A new charge is being imposed on police housing, sparking fears it will push officers out of rural and remote areas.
The occupancy charge could range from £200 to £600 depending on house sizes, according to policing publication 1919 Magazine.
Police Scotland says the charge will still be much less than the cost of maintaining the houses, which are mainly in the Highlands, islands and Argyll.
The Scottish Police Federation, which represents rank and file officers, said the special housing is needed in areas with a high cost of living and popular with tourists.
“They’ve suddenly got this extra charge to pay which they haven’t budgeted for so lots of them are saying, I can’t afford that so I’m going to have to leave,” said Caroline Macnaughton, north area secretary of the SPF.
“They’re going to end up struggling to provide police resources in these rural areas.”
‘Half would consider moving’
The SPF had earlier surveyed staff who live in police housing.
The result suggests 38% would try to transfer if a charge was imposed. Half would at least consider moving.
Ms Macnaughton added: “Some of them in really remote areas live in houses attached to the police station, so day and night people knock on the door of the house, whether the officer’s in pyjamas or whatever because they know it’s the police station and they know the officer lives attached to it.”
Police Scotland has to meet a multimillion-pounds historic tax liability on its housing by April 1.
A significant refurbishment programme is under way to improve existing housing stock.
– Police Scotland.
The new charge will not be imposed on housing which is not up to standard – a separate problem he SPF says is making life hard for officers.
An estimated charge will be based on social housing rents. Three months notice will be given before the charge is imposed.

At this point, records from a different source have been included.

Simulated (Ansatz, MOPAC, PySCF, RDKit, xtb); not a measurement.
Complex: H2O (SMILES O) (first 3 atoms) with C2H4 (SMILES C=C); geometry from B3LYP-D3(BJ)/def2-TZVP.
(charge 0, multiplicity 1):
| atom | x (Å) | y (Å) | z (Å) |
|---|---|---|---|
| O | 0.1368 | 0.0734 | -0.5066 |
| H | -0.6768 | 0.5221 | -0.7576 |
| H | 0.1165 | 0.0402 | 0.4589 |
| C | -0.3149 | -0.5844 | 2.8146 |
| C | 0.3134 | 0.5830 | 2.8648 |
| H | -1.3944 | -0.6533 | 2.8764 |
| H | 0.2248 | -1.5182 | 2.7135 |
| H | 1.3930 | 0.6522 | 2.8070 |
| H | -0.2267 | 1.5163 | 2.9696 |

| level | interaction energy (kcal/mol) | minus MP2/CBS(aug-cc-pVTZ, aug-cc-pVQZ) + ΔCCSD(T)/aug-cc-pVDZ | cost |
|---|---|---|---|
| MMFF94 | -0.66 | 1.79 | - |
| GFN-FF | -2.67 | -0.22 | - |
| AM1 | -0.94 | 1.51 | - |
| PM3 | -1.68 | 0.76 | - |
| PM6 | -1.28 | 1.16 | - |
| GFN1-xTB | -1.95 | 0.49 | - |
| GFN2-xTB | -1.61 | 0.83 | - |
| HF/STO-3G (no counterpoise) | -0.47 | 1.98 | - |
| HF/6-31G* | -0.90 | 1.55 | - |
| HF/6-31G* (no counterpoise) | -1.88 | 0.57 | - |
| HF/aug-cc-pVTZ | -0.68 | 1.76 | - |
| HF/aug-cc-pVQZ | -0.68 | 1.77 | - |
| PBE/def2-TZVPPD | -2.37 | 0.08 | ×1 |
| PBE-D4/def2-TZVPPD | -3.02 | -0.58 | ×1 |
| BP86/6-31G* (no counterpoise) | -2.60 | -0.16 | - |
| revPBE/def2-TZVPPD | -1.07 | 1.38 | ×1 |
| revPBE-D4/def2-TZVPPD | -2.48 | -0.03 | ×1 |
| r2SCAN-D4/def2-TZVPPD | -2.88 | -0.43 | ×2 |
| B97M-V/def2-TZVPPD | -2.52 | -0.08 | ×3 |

A Police Scotland spokesperson said: “Police Scotland maintains a large volume of police housing and it is vital that the provision of this accommodation is sustainable and makes the best use of resources. A significant refurbishment programme is underway to improve existing housing stock and ensure it is sustainable.
“Police housing occupancy charges will be competitive compared to the private rental or mortgage market and Police Scotland will not make a profit by collecting an occupancy charge. We are continuing to proactively engage with officers on this.”